Okay. I’ll move to a question on margins for the optical segment. They were up year-over-year despite lower volumes in 1Q. How sustainable are the margin improvements in the near-term if in the absence of volume improvement? And maybe a follow-up to that, long-term margins in this business, particularly if you sort of think about the right balance between selling fiber and connector products, where should long-term margins be?

Edward A. Schlesinger

Yes. So, as we ended 2022, even really sort of towards the middle of 2022, we acknowledge that our profitability in total wasn’t where we wanted it to be, difficult supply chain environment. We absorbed a lot of inflation. And so we set out to take a number of actions to improve our margins. We talked about that on our fourth quarter and on our first quarter call.

Optical Communications is a business where we enacted all of those things. We increased our price. We improved the way we operate our factories. We talk about that as improving our productivity metrics. Think about it as running a much more efficient factory. And we just took cost out of our business. We still have more work to do in this space but in total and in optical, in particular, in Q1 our margins went up.
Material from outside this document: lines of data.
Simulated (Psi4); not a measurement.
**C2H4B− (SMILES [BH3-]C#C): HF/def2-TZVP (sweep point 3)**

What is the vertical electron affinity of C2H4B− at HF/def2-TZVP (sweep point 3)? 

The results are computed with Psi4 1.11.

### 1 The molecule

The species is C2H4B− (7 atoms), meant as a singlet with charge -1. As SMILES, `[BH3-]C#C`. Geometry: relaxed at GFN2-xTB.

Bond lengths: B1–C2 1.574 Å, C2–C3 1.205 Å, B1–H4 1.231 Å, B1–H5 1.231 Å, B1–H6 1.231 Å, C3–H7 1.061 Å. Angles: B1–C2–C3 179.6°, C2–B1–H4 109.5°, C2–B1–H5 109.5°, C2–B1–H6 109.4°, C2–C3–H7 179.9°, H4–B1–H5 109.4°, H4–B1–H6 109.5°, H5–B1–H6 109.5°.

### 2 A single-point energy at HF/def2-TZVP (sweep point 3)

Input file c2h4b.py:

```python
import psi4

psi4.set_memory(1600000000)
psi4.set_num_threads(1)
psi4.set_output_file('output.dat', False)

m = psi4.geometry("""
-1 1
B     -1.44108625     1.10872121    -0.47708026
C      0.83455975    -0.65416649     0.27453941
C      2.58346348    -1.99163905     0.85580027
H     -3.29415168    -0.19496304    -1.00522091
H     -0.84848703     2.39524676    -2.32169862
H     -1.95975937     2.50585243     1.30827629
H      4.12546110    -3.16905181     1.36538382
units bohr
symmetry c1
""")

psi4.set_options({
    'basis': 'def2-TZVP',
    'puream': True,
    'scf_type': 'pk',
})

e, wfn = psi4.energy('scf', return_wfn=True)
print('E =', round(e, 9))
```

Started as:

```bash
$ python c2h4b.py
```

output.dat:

Our sales were actually down and our margins went up, which is not what you would typically expect in that kind of an environment. I think that is sustainable for us. We definitely intend to, it continue to improve our margins. In optical, I think we probably need volume to get back to where it was, to see a step-up in margins like a meaningful step-up in margins from where we are.

If you go back to maybe the back half of 2018 or the front half of 2019, those margins were probably about as good as we had in this business. And I think that’s sort of where we aspire to get to when we get our volume back and with the additional actions that we’re taking.

Samik Chatterjee

Okay. Just a clarification there, what’s the pricing dynamic on that front? Is pricing contributing to it? And as some of this demand comes off, what are you seeing on the pricing front?

Edward A. Schlesinger

Yes. Price — we took pricing actions in optical, so that has for sure contributed to it. So far, so good, I think the place where we saw the tightest capacity was in fiber and cable. It’s still reasonably imbalance supply demand. So, I think it’s reasonable to assume that the pricing holds. I have not yet really seen significant deflation in cost. So, I think to the extent that happens, that’ll be something for us to watch. Now that’s positive, but the question is will we be able to hold our pricing increases in that environment.

Samik Chatterjee

Okay. You do give us the split for the optical business in terms of revenue by carrier and enterprise. And if you look at 1Q, carrier was down year-over-year, enterprise was up. The question on that front was going to be, is overall enterprise still holding up a bit better? Is there more risk to downside than in the coming quarters from the enterprise side?

Edward A. Schlesinger

I think in general for us, it’s very customer specific in terms of where we’re seeing declines or where we’re seeing sort of the pacing of projects. Enterprise was down sequentially from Q4 and capital spending at a lot of the large hyperscalers has definitely declined from the run rate where it was. But you’re right, I think the more marked impact was in carrier.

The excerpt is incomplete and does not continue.